A Taylor polynomial of order $n$ around $z=z_0$ for the function $f(z)$ (assuming it is at least $n$ times differentiable at $z=z_0$) is a polynomial $P$ such that $$\deg P \le n$$ and which satisfies the $n+1$ conditions $$f(z_0)=P(z_0), \quad f'(z_0)=P'(z_0), \quad f''(z_0)=P''(z_0),\quad \ldots, \quad f^{(n)}(z_0)=P^{(n)}(z_0).$$

It's not hard to see that there is exactly one such polynomial (hence the Taylor polynomial of $f$ of order $n$ at $z=z_0$), and it has a relatively simple expression if it is written in terms of powers of $z-z_0$ instead of just powers of $z$ (although of course, there's no distinction if $z_0=0$). This expression is: $$P(z)=f(z_0)+f'(z_0)(z-z_0)+\frac{f''(z_0)}{2!}(z-z_0)^2+\cdots+\frac{f^{(n)}(z_0)}{n!}(z-z_0)^n=$$ $$=\sum_{k=0}^n \frac{f^{(k)}(z_0)}{k!}(z-z_0)^k.$$

Given the coincidences between $f$ and $P$, it is expected that $P$ represents to some extent a good aproximation of $f$ for values of $z$ close enough to $z_0$. Even more, for many functions taking $P$ with greater and greater order provides better aproximations, even to the point that with $n\to\infty$ the error of the approximation tends to zero and so the result is $f$ itself. The limit of the Taylor polynomial for $n\to \infty$ is $$\lim_{n\to\infty}\sum_{k=0}^n \frac{f^{(k)}(z_0)}{k!}(z-z_0)^k=\sum_{k=0}^\infty \frac{f^{(k)}(z_0)}{k!}(z-z_0)^k=$$ $$=f(z_0)+f'(z_0)(z-z_0)+\frac{f''(z_0)}{2!}(z-z_0)^2+\cdots+\frac{f^{(n)}(z_0)}{n!}(z-z_0)^n+\cdots,$$ and this becomes an alternative expression for $f(z)$ know as the Taylor series of $f$ or the Taylor [series] expansion.

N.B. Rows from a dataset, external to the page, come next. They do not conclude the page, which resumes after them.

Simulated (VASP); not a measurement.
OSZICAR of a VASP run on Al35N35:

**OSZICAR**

Anyway, this coincidence between $f$ and it's Taylor series is not always the case. In the first place, sometimes the coincidence holds for $z$ in a certain set containing $z_0$. For holomorphic functions,this is the set of the $z$ values such that the series converges (it can be proven that it will always be an open disc with center at $z_0$ and perhaps some or all the points of its border). But if this is the case, it is still true that $f$ equals it's Taylor series at that specific set.

Nevertheless, when $f$ is a polynomial of order $n$, it's Taylor polynomial of order $n$ at any $z_0$ is $f$ itself since it satisfies al the conditions (check), and so in this case $P$ is also the Taylor series (which is a finite sum and hence convergent for every $z$, so that $f(z)=P(z)$, it's Taylor polynomial. But attention, this happens only for polynomials: for every other holomorphic function the Taylor series is an infinite sum.

Finally, it can be seen that if $z_0$ is a zero of the polynomial $f$ of multiplicity $m$, then $f(z_0)=f'(z_0)=f''(z_0)=\ldots=f^{(m-1)}(z_0)=0$ and $f^{(m)}(z_0)\neq 0$ (this can be proven from the expressión $f(z)=(z-z_0)^kg(z)$, with $g(z_0)\neq0$). Or the condition on the derivatives can be taken as definition for multiplicity of a root and then prove through Taylor expansion that the last expression is true.

Whatever the chosen definition, the condition on the derivatives implies that $$f(z)=f(z_0)+f'(z_0)(z-z_0)+\frac{f''(z_0)}{2!}(z-z_0)^2+\cdots+\frac{f^{(n)}(z_0)}{n!}(z-z_0)^n=$$ $$=\frac{f^{(m)}(z_0)}{m!}(z-z_0)^m+\frac{f^{(m+1)}(z_0)}{(m+1)!}(z-z_0)^{m+1}+\cdots+\frac{f^{(n)}(z_0)}{n!}(z-z_0)^n.$$ The first term in the last expression would be $c(z-z_0)^m$ with $c\neq 0$, and the others would be the higher order terms.